This will: 1. Download the file to the downloads directory 2. Calculate its MD5 hash 3. Detect the file type 4. Create pre-filled metadata 5. Automatically start the interactive annotation process

Command Options

The get command supports the following option:

biotope get [OPTIONS] URL

Available Options

  • --output-dir, -o: Specify a custom directory for downloaded files
    biotope get https://example.com/data/file.txt --output-dir /path/to/dir
    

Automatic Metadata Generation

When downloading a file, the get command automatically generates initial metadata in Croissant ML format. This includes:

  • File identification (name, path, MD5 hash)
  • File type detection
  • Source URL
  • Creator information
  • Creation date
  • Basic record set structure

The generated metadata follows the schema.org and Croissant ML standards, making it compatible with the rest of the Biotope ecosystem.

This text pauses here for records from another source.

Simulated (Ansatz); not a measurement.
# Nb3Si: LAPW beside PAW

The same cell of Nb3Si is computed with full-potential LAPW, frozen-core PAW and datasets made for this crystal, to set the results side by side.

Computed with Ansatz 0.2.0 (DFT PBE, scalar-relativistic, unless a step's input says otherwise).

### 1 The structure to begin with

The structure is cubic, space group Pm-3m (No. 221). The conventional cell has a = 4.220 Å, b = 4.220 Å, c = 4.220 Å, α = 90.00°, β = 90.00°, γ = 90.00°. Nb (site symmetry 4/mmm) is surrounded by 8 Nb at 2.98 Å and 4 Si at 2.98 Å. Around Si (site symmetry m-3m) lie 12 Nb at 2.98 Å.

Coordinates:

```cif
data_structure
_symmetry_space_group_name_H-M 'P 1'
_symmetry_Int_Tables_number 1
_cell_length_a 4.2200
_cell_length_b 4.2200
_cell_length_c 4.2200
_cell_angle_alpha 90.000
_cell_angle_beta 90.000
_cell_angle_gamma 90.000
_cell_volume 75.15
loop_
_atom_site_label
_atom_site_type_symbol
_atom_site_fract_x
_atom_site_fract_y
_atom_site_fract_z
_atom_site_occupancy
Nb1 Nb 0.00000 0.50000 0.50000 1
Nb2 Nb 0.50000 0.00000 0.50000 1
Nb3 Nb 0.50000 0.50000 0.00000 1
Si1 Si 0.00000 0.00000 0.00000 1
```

Example Generated Metadata

{
    "name": "Dataset_file.txt",
    "description": "Dataset containing file downloaded from https://example.com/data/file.txt",
    "url": "https://example.com/data/file.txt",
    "creator": {
        "@type": "Person",
        "name": "username"
    },
    "dateCreated": "2024-03-21",
    "distribution": [
        {
            "@type": "sc:FileObject",
            "@id": "file_md5hash",
            "name": "file.txt",
            "contentUrl": "https://example.com/data/file.txt",
            "encodingFormat": "text/plain",
            "sha256": "md5hash"
        }
    ]
}

Interactive Annotation

After downloading, the command automatically starts the interactive annotation process. You can:

  1. Review and modify the pre-filled metadata
  2. Add additional fields and record sets
  3. Specify access restrictions and legal obligations
  4. Add collaboration information

The interactive process follows the same workflow as the annotate command, but with pre-filled information to save time.

Error Handling

The command handles various error cases gracefully:

  • Download failures: Displays an error message and exits
  • Annotation failures: Shows the error and allows you to retry
  • Invalid URLs: Provides clear error messages
  • File system issues: Handles permission problems and disk space issues

Best Practices

  1. Use Meaningful URLs: When possible, use URLs that reflect the content or purpose of the file
  2. Organize Downloads: Use the --output-dir option to keep downloaded files organized
  3. Review Metadata: Always review the pre-filled metadata before saving

Examples

Download and Annotate a CSV File

biotope get https://example.com/data/expression.csv

Download to a Specific Directory

biotope get https://example.com/data/expression.csv --output-dir ./data/raw

Integration with Other Commands

The get command integrates well with other Biotope commands:

  • Use biotope annotate validate to validate the generated metadata
  • Use biotope read to read the downloaded and annotated files
  • Use biotope chat to ask questions about the downloaded data

Troubleshooting

Common Issues

  1. Download Fails
  2. Check your internet connection
  3. Verify the URL is accessible
  4. Ensure you have write permissions in the output directory

  5. Annotation Fails

  6. Check if the file is corrupted
  7. Verify you have sufficient disk space
  8. Ensure you have the required permissions

  9. Metadata Issues

  10. Use biotope annotate validate to check metadata validity
  11. Review the pre-filled metadata carefully
  12. Make sure all required fields are filled

Getting Help

For additional help, use:

biotope get --help

This will show all available options and usage examples.